When a tenant tries to force me into being a charity to them, that’s when all heck breaks loose and I go into full-on “kick ’em out” mode. There is a sharp difference in attitude between someone requesting an act of mercy vs. someone copping an attitude, being passive-aggressive and stealing from me.
We as landlords get what we tolerate. Anyone who allows tenants to run the show sets up a false expectation in the tenants’ mind of what the next landlord will do and what he should tolerate. This is bad for the industry and bad for the tenant who might get a no-nonsense landlord next time.
I am not strict. But I do draw the line at the lease. If you can’t pay: move out. If you don’t move out after 7 days of picking my pocket, I evict you. Period. If you don’t plan on living up to this agreement, then don’t live in my house. Go live with a friend, a relative, or apply for Government housing.”


If residents cannot pay, I point them to resources, if they don’t feel their situation is legitimate enough to ask for help, that means they are spending their money elsewhere and it’s not a legitimate need such as temporary job loss. I usually send them a list of resources they can reach out to like Salvation Army, churches etc.

One tenant recently had a severe burn and has not been working for the last month and I gave him this list, he was able to get assistance for 2 months of rent from Salvation Army. They do not pay his late fees, so I will still apply his rent to late fees first when his rent payment in August from him (not Salavation Army) is due…
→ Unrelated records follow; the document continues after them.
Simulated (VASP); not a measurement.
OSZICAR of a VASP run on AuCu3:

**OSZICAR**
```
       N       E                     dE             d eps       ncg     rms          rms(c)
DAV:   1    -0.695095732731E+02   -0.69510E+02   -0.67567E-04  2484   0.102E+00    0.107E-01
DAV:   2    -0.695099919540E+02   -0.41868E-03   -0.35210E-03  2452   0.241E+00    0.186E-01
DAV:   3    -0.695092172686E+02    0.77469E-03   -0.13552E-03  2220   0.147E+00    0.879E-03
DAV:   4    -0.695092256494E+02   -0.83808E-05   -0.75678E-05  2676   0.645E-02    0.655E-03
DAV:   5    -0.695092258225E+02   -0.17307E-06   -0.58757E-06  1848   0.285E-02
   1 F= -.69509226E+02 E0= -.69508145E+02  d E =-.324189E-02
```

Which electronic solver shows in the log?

This was a legitimate need in that case and it was great that he was able to get the assistance needed. This only helps if they contact you ahead of being late otherwise this delays things quite far out while waiting for their approvals etc. He was still late and I still sent him all of the notices for eviction if he does not pay etc so that in the event he is not approved we don’t delay the eviction process further (if his case was not legitimate). You can find and create your own list of resources (for your own local area) that a late tenant can contact by searching agencies on the following website –


A landlord asked: How long do you typically agree to hold a property for an approved rental applicant who is willing to give a deposit or fee for you to hold the property and take it off the market? This is with the understanding that during the holding period, you, the landlord, will not get rent. Actual Rent will not start until the resident moves in.

One seasoned landlord gave the following recommended formula:

“The time I will hold a unit off the market waiting for someone to pay rent is a function of my market. I take it as a function of the local vacancy rate. Here it’s around 4% which translates to about two weeks (think 2/52 is 0.038 or 3.8% which round to 4%). If I hold a unit longer than 2 weeks at the current local vacancy rate I am a sub par performer. I won’t do that. Now if local vacancy rates are 12% (6 weeks) then I would easily be willing to hold for a month. If the unit is highly desirable then I would lessen the time and correspondingly if it’s hard to rent I would increase the time.”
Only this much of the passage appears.